The murder of Saudi dissident journalist Jamal Khashoggi will change the relations between Washington and Riyadh, says an academic, adding that the US Senate will impose its will despite President Donald Trump’s unwavering support for Crown Prince Mohammed bin Salman.
The comments came after top Republican senators blamed bin Salman for ordering the murder of Khashoggi at the Saudi consulate in the Turkish city of Istanbul.
“This is going to weaken Trump because the Senate is going to take a role here. Remember under the constitution, the president conducts foreign policy with the advice and consent of the Senate … There is going to be a definite challenge to Trump’s way of handling this and frankly he is not going to prevail in this instance. The Senate is going to exercise its will and change the relation between the United States and Saudi Arabia,” James H. Fetzer, professor emeritus at University of Minnesota Duluth, told Press TV in an interview on Wednesday.
“It is an embarrassment that the president of the United States did not assert the moral authority of the United States by condemning this atrocity which is clearly conducted at the hands of the crown prince … This is the test of the moral authority of the United States. Trump has failed but the Senate will do its best to reconstitute the situation in a far more appropriate response,” he added.
Khashoggi, 59, a one-time royal insider, who had recently been critical of Mohammed bin Salman, was killed after entering the Saudi consulate in Istanbul on October 2. For weeks, Riyadh denied any involvement in the journo’s disappearance but under growing international pressure, it eventually acknowledged that the man had been killed and dismembered in a premeditated murder.
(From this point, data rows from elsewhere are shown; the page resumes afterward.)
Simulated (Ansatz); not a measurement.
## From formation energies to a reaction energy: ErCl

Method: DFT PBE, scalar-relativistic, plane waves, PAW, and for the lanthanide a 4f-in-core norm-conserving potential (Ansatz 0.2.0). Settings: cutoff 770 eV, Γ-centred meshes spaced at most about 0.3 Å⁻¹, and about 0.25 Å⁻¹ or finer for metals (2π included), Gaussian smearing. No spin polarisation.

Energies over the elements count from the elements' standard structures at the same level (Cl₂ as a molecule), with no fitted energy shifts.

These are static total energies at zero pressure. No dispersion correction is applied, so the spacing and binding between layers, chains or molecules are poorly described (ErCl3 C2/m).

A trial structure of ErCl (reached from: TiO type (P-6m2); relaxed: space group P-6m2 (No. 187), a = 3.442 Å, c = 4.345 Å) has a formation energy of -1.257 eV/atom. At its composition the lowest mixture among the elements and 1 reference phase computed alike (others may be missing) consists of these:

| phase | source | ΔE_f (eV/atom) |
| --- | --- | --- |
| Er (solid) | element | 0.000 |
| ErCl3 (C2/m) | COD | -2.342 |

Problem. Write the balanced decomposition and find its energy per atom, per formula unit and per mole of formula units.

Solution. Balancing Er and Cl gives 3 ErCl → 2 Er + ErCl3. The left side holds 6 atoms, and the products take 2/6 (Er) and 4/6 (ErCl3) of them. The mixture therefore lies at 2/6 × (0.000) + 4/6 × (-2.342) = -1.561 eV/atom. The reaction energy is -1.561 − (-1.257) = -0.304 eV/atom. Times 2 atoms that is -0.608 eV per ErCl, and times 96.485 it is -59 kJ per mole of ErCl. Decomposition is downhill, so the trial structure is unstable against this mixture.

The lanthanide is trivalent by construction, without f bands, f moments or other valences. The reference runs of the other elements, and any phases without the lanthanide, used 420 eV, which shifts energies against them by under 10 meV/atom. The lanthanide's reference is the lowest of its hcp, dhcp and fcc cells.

However, the Saudi regime has sought to distance the heir to the throne from the assassination despite emerging evidence alleging otherwise. A recent report by the US Central Intelligence Agency (CIA) suggested that bin Salman had been behind the gruesome crime.
The killing of Khashoggi, a Washington Post columnist, has strained Riyadh’s relations with the West and battered bin Salman’s image abroad. Saudi Arabia claims that the prince had no prior knowledge of the murder.